Pause in the Decline of Christianity

Many posts have discussed the role of religion in American life.

Gregory A. Smith et al. at Pew:

After many years of steady decline, the share of Americans who identify as Christians shows signs of leveling off – at least temporarily – at slightly above six-in-ten, according to a massive new Pew Research Center survey of 36,908 U.S. adults.

The Religious Landscape Study (RLS) is the largest single survey the Center conducts, aiming to provide authoritative figures on the size of U.S. religious groups because the U.S. census does not collect that information.

We have conducted three of these landscape surveys over the past 17 years, with more than 35,000 randomly sampled respondents each time. That’s enough to paint a statistical portrait of religion not only nationally, but also in all 50 states and the District of Columbia, as well as in 34 large metro areas.

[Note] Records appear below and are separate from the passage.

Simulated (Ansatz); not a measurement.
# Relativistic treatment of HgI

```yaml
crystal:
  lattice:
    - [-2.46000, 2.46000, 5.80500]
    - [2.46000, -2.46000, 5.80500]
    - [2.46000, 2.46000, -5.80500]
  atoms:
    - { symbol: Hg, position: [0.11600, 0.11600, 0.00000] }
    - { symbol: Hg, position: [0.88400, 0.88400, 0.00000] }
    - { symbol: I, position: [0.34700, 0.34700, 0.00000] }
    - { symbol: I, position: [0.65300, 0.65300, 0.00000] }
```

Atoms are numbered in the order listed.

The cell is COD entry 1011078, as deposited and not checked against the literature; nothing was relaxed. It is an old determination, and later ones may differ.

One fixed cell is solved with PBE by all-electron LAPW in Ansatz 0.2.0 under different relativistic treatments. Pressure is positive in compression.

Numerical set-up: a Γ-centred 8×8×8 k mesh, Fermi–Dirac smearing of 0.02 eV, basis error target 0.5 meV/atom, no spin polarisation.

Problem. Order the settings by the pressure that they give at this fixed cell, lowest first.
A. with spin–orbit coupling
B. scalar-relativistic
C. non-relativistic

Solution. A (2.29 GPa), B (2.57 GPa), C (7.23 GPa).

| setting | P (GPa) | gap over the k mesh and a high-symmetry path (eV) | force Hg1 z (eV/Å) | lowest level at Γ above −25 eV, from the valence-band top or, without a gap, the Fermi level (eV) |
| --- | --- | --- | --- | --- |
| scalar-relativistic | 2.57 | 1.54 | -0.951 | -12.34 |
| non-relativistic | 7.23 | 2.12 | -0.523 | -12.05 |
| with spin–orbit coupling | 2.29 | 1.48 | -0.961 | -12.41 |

This introductory essay walks through the big-picture trends: evidence both of a long-term decline in American religion and of relative stability in the last few years, since 2020 or so.

Jump to an executive summary of key findings.

Search for data on religious groups.

The first RLS, fielded in 2007, found that 78% of U.S. adults identified as Christians of one sort or another. That number ticked steadily downward in our smaller surveys each year and was pegged at 71% in the second RLS, conducted in 2014.